The past, present and future of tags.

To illustrate how badly I digress while writing… this entry started off with the title “I hate social networks”. Go figure.

In some ways I am mildly obsessive-compulsive about organizing stuff. Which means that I’ve sorted things in boxes, categories, hierarchies, systems. It always breaks.

I buy paperback books because then I know they all fit in the same shelves (maybe also because they are cheaper), and I try to get all books in a series from the same printing (or at least the same publisher) so the cover art/bookends fit nicely. I can sort and pack stuff effectively – until I end up with all the small, irregular stuff that can’t be stacked, doesn’t have enough similar items to be packed together.

When moving I spend 90% of the time on the last 10% of stuff. Excluding cleaning… that too takes 90% of the time… procrastinating away from. Perhaps I spend so much time sorting and packing the last 10% of stuff so I can avoid the cleaning for a bit more?

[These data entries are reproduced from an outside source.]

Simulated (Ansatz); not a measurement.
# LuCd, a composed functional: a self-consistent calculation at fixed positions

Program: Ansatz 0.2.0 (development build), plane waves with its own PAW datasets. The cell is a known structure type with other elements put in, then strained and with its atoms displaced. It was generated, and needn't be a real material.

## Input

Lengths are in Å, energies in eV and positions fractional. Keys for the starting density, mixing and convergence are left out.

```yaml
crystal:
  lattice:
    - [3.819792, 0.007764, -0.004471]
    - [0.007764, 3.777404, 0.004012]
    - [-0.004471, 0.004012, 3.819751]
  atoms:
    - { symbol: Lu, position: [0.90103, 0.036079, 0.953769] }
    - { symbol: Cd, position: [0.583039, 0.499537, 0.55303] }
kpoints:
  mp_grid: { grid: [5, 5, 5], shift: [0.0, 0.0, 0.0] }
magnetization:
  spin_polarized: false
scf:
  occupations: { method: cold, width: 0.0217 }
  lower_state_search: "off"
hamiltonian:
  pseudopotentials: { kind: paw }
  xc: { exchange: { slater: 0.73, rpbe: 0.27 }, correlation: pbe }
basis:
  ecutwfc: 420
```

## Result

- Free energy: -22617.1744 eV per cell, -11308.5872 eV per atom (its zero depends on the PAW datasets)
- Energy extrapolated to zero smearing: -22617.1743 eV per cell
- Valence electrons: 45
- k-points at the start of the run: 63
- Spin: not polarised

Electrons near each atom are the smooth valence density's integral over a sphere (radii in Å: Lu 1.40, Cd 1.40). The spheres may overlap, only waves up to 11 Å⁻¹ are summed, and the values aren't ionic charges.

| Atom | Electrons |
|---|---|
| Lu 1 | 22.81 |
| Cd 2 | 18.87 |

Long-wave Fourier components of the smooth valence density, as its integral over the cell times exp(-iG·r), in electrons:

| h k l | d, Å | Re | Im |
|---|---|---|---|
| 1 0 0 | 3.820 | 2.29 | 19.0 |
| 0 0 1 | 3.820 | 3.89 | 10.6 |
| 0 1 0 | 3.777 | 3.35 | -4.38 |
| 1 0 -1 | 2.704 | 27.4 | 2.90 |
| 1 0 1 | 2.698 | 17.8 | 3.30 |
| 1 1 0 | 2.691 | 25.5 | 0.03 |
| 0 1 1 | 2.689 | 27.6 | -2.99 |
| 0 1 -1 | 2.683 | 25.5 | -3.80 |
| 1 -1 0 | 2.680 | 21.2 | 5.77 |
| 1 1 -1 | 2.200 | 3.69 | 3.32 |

Back to digital sorting and stacking.

I’ve tried partitioning hard disks, building hierarchies of folders, naming systems on documents, lists and whatnot. For blogs I’ve tried hierarchical categorizing (until multiple root folders contains like named leaves), no categorizing (teh horror) and lots of categories (tags without the actual usability).

Anyway, with the advancement of tags I feel I am getting closer to something usable. Broad categories where each item is part of one, and lots of tags attached to each item. Only three problems remain.

  1. The categories are always wrong
  2. There are always tags missing on the items
  3. Tags ends up nearly duplicated, so that they doesn’t tie together like items

Now, the last gripe might be fixed by regularly maintaining the tags, and having a system for defining synonyms. (a bit of work, easier with the right “tool”).

Missing tags are fixed by regularly maintaining tags and items, and can easily evolve into a monster. It can be handled if older items grow towards a suitable set of tags over (a not too long) time. One action that have started to be included in solutions for the Internet, is the ability for the community to help you tag your items. This lets items (images, blog entries, links) mature in their descriptions faster if your community is involved. If you let them. I.e.Google lets you play a game and help them tag images.

The first problem listed above is fixed by the impossibly hard problem: Few and general (broad) categories. Yes, that easy – and still hard to do.

I really want to look into Topic Maps. But that seems like too much work to maintain. Although the possibilities are alluring.


Identity, trust and OpenID

I recently wrote about OpenID on my journal, and I left kind of an overwhelming positive attitude simmering around the post. I still think you should read it or something authoritative on what OpenID is if you don’t know what it is. No, I don’t think OpenID is a silver bullet that will cure all identity and trust evilness on the web. OpenID itself once was presented as being about identity, not trust on the grounds of trust requiring identity. I don’t think OpenID goes very far towards machine readable identity, but it does go towards human readable identity.

Identifying as an URL instead of with a nickname and a password isn’t that much of an improvement. It proves you have access to some kind of an account giving you an ability to deploy web pages, and a pipeline to an OpenID server that accept you as a user. Since you can host your own OpenID server and web space is cheap (as in free) – this isn’t very comforting. Any service allowing users to authenticate comments with nothing else than an OpenID will find themselves swarmed with spam in no time.

This is known, and will be handled by making use of conventional spam filtering, captcha’s, requirement of creating an account (by OpenID identification) instead of anonymous submission (with OpenID signatures) and other means.

In addition someone will try (or have, what do I know?) white- and/or blacklisting. This might or might not totally destroy what OpenID is all about. As I see it. Blacklisting will probably work, but doing it will be walking on the edge. Blacklisting each individual account will be wasted resources. Each account is just one URL, and spammers can generate one for each comment and never run dry, even if they change the actual account. Delegation would probably be used, so you would need to keep lists on the endpoints as well. Blacklisting domains could be done, but it would require a bit of finesse or human intervention. Spammers manage to get hold of legitimate accounts, or accounts on legitimate hosts… one wrong step and you’d blocked a legitimate, and possibly popular, provider.

White listing would be impossible to do without wrecking it all. One of the cornerstones of OpenID is that you can set up your own provider, but if it was blocked by all from the start… Ok, that wouldn’t do, would it.

Where OpenID will, and do, work is between humans. If I write something, say in a WordPress blog… Incidentally I do… and start signing (in and by) as the URL of this blog, then people will know that I wrote the [whatever] I signed, and they can look up where I keep my identity and see what I am about. And what I write. That I am (most likely) a human being. This will lead to trust.

Only thing missing is spammers making sure their comments seem genuine, and lead readers on a click-through chase to a spam/ad page by way of the OpenID URL… Oh, well. Hope they don’t get that idea from me.